IHS at the 20th Biennial Congress of the New Chaucer Society (London, 10-15 July 2016)

Aditi Nafde, University of Newcastle, and Elon Lang, The University of Texas at Austin, have organized a session for the 2016 NCS and we owe them a huge ‘thank you’ for their enthusiasm and hard work. The session is included in the Chaucerian Networks thread, and will run on Tuesday, 12th July, from 4:00-5:30 pm in PP2.

After Chaucer

Here is the original call for papers:

This roundtable seeks papers that address the influence and afterlife of manuscripts and text-makers that contributed to the continuity and development of England’s literary culture both during and after Chaucer’s life. We invite proposals that consider the networks of poets, scribes, books, and other cultural influences that led to Hoccleve’s famous identification of Chaucer as his poetic “fadir” and as the “firste fyndere of our fair langage”. What textual and cultural networks may have supported Chaucer’s early canonization and contributed to the broader fabric of late medieval literature? How might Chaucer’s as well as Hoccleve’s and others’ influence help us reposition the centre of late medieval literary and material culture? If so, how might other texts and authors be reconsidered in relation to Chaucer?

Papers might focus on codicological, palaeographical, and book historical work on books produced before and after Chaucer, on manuscripts that might have influenced Chaucer’s manuscripts, and on Chaucer’s works produced posthumously. Likewise, papers might examine readings that can be traced through Chaucer, both back to his influences and forward to Hoccleve and his other inheritors.

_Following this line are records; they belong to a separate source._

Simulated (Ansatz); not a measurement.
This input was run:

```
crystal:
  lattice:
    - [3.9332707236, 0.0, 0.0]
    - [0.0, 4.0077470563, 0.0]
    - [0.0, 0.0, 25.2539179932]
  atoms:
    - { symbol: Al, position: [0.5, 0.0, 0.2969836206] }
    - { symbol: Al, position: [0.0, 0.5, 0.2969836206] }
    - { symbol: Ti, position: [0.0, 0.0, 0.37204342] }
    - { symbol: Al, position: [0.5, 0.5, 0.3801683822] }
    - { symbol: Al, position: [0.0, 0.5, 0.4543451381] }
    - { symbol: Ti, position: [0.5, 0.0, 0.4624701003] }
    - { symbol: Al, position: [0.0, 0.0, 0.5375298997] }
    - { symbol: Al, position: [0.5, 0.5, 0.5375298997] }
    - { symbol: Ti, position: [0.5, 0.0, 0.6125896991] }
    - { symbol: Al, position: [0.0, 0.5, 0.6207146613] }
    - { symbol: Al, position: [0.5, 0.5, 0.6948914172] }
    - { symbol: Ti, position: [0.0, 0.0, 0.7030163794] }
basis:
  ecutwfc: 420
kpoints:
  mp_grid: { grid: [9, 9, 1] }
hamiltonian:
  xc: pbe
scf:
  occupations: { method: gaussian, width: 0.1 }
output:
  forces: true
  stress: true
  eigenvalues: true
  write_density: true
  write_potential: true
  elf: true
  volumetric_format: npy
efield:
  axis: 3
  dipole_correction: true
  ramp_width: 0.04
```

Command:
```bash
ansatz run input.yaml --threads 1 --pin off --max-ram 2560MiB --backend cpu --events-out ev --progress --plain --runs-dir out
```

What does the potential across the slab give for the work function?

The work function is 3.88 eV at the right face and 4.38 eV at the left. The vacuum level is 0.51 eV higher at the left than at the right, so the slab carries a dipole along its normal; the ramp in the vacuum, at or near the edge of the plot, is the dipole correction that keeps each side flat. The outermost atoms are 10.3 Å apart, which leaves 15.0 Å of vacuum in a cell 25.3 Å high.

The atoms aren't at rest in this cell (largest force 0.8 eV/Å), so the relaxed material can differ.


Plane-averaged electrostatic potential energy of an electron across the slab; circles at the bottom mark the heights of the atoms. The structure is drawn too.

And here is the line-up for the roundtable:

  • Jenni Nuttall, St Edmund Hall, University of Oxford, “Form and Fashion in Lancastrian Poems”
  • Gabriel Haley, Concordia University, “Secularized Contemplation: Chaucer’s Lyrics in the Fifteenth Century”
  • Helen Hickey, University of Melbourne, “How Are Authors Made? Reading Chaucer and Hoccleve with the Encyclopedists”
  • Madeleine L. Saraceni, Yale University, “‘He fo in herte is vnto wommen alle’: Antagonism and Ambivalence in Hoccleve’s Series”
  • Phillipa Hardman, University of Reading, “A Late-Middle-English Literary Decorator: Chaucerian and Other Echoes in the Sowdone of Babylone”

Please consider joining the session for what promises to be a wonderful discussion of pre- and post- Chaucerian textual, intellectual, and cultural networks.